A Composer’s Notebook (3) – Sir Harrison Birtwhistle at the Southbank: ‘Semper Dowland, Semper Dolens’ and ‘The Corridor’

Saturday, October 3rd, 2009

the-corridor1It is always very strange to write long time afterwards about performances one experienced, even more if one –that is, me- seemed to rather carelessly not take down notes about it. Nevertheless, I reckon the distance and the forgetting provide an extra filter for the judging of the pieces, as indeed one only carries within the more memorable instances, the more striking gestures and long lasting instants. It is under this distant and faint light that I approach the reviewing of these two performances: Birtwhistle’s double bill at the Queen Elizabeth Hall (Semper Dowland, Semper Dolens and The Corridor) and (in the following A Composer’s Notebook entry) the English National Opera rendition of Kaija Saariaho’s opera L’Amour de Loin.
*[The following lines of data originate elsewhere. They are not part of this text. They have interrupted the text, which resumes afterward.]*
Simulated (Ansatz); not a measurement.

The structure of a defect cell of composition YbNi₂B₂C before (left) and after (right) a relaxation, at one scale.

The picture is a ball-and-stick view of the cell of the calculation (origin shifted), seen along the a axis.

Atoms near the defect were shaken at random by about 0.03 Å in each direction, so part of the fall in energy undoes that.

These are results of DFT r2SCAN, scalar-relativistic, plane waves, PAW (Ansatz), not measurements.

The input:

Sir Harrison’s Fest opened with Semper Dowland, Semper Dolens -overall, a truly remarkable enterprise to undertake-. This adaptation/rewriting combined together two peaks of the lute’s master production: the Lachrimae and six beautiful songs. Although, as Sir Harrison writes in the notes that he thinks of arrangement as an act of love, I still thought there could (or even should!) have been some more love (as in arranging) going on in this work. In a way, I was expecting him to have found a wonderful way of writing in those original pieces by Dowland into something bigger, of the sort of creating a contemporary context for them: make them appear and disappear, skilfully, from within the textures and back again in a sort of exquisitely controlled palimpsestic discovery.

We had a glimpse of an attempt to do precisely that in the first and last Lachrimae, but everything else in between just felt a little bit too much of a costumary –if superbly executed- transcription. Because there were no truly remarkable additions to the originals, I could never understand why there was a need not to have a consort of viols play the Lachrimae, as Birtwhistle’s different ensemble didn’t seem to add that much to it. Similarly, the songs (only accompanied by a modern harp) made me wonder why not use a theorbo, a lute, or whatever good old Dowland chose himself to accompany the singer, since nothing was done to alter the music, or add layers to it.

In an ironic way, for a man so bold in his statements, Semper Dowland, Semper Dolens felt like an awkward state of indecision: neither just presenting the original music and claiming authorship only of the actual idea of the juxtaposition/interspersing, neither a complete and bold reworking of the pieces so that they became part of a much larger –with much more Birtwhistle in it- work.

the-corridorOn the contrary, with The Corridor we found Sir Harrison much more at ease and, indeed, we did hear some true sparks of his bold dramatic talent. A piece of musical drama that wants to look at a very brief moment of time (that of Orpheus and Eurydice transiting from Hades and back to the world, and the former’s fatal turn to look back with the consequent loss of Eurydice), and so not unlike –at least in intent- to Arnold Schönberg’s Erwartung.

Here, with a hands-free set up, Birtwhistle manages to achieve again that well known skill of his which is dramatic pacing. I wouldn’t say completely flawless, as there was abundance of rhetorical moments which did weaken the direction of the piece, which was overall gripping and very effective indeed. The vocal lines were in places reminiscent of certain features of his opera The Minotaur, if –at least for myself- more expressive and successful than those sung by the half man, half beast and his Cretan colleagues.

Despite all of that, the sung passages lacked a certain variety and a stronger sense of direction. Not dramatic direction, but purely a sense of musical journey through different areas (either textural, tonal or rhythmical). The music felt disappointingly unchanged after all the emotional transformation the characters –and the audience- underwent.

But the greatest moments of the piece, and indeed the night, were the instrumental interludes for the main action, when the singer took over the stage acting as a sort of commentator/spectator of the unfolding drama reciting the text rather than singing it. Then the music was focused –with Birtwhistle’s little obsessive mobile motives that kept rotating in the ensemble- and the whole atmosphere just lifted up. The somehow rhetorical text could flow undisturbed, the ensemble could be what Birtwhistle is as a composer, and –sadly, but not that much- we could dispense with his vocal lines.

It is a bitter irony that the best parts of what pretends to be a musical drama are those spoken and not those sung. But we shouldn’t mind when those are totally gripping and extraordinarily expressive; and when the whole enterprise shows so much integrity and talent.